First of all, my wife has avoided it like the plague. Not because of how heavy the game is, but because historical games aren't her thing at all. I'm lucky if I can get her to join in on a game of 7 Wonders.

Having said that, the rules really aren't that complex. In a 2p game you'll each be taking turns doing one of the following three actions: buying a card, assigning a worker, or hiring an architect to basically complete a portion of a Wonder you're working on. That's really all there is to playing the game. Playing the game well, however, is another matter. To do well you want to continue to improve your resource output and be mindful about what your opponents are doing. If your opponent goes heavy military, make sure you have enough stability or a strong military of your own to handle things. Also, the game has varying difficulty levels, and it's easy to give someone a handicap so that new players aren't at a disadvantage.

Now for the 2p game specifically, I would actually say that this is where the game is at its heaviest, because the game is essentially a zero sum game. When you gain points by denying your opponent points, you're essentially gaining 2 points for every point, since you're taking that opportunity away from your only opponent. Also, and this is the thing that bugs me most about the game with less players, is that there are less cards that come up in each age to be purchased. I realize that this is to keep the game tight, but one thing that can happen from time to time is that you get an abundance of one type of card and may never see another type during that age. I played one 2p game where it was almost nothing but military and war cards for the entire second and third age. This is the nature of the game though. At its heart, Nations is an engine-building game where you have to adapt to the changing landscape that the game gives you as it unfolds.

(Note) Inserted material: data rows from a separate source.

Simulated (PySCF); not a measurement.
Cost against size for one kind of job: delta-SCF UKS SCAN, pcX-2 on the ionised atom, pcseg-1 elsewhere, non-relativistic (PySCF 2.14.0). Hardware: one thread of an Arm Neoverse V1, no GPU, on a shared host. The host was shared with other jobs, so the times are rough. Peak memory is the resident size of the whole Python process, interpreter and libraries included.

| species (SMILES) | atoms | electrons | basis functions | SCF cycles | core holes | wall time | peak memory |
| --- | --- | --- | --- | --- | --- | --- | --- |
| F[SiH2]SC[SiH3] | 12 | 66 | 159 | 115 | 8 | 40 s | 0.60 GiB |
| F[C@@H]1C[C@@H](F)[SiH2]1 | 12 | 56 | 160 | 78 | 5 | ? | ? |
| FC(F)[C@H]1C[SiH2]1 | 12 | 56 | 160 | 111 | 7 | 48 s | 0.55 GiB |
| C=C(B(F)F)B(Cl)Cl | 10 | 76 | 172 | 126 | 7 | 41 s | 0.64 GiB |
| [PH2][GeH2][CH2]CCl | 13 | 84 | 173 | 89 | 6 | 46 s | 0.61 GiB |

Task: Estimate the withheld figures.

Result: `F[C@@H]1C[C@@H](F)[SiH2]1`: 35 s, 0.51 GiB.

Despite all this, I enjoy Nations at 2p, and don't think it's all that different from other player counts, except that each game will clock in at around an hour once you're familiar with it. Just realize that competition is much more important, and the variety of cards in each game may be hit or miss. On the plus side though, you're seeing less cards per game with 2, which gives the game substantially more replay value than it already has.

Nations also works really well as a solo experience, and has become one of my favorite solo games to date. It's a great way to learn the game without having quite as much tension on each of your turns.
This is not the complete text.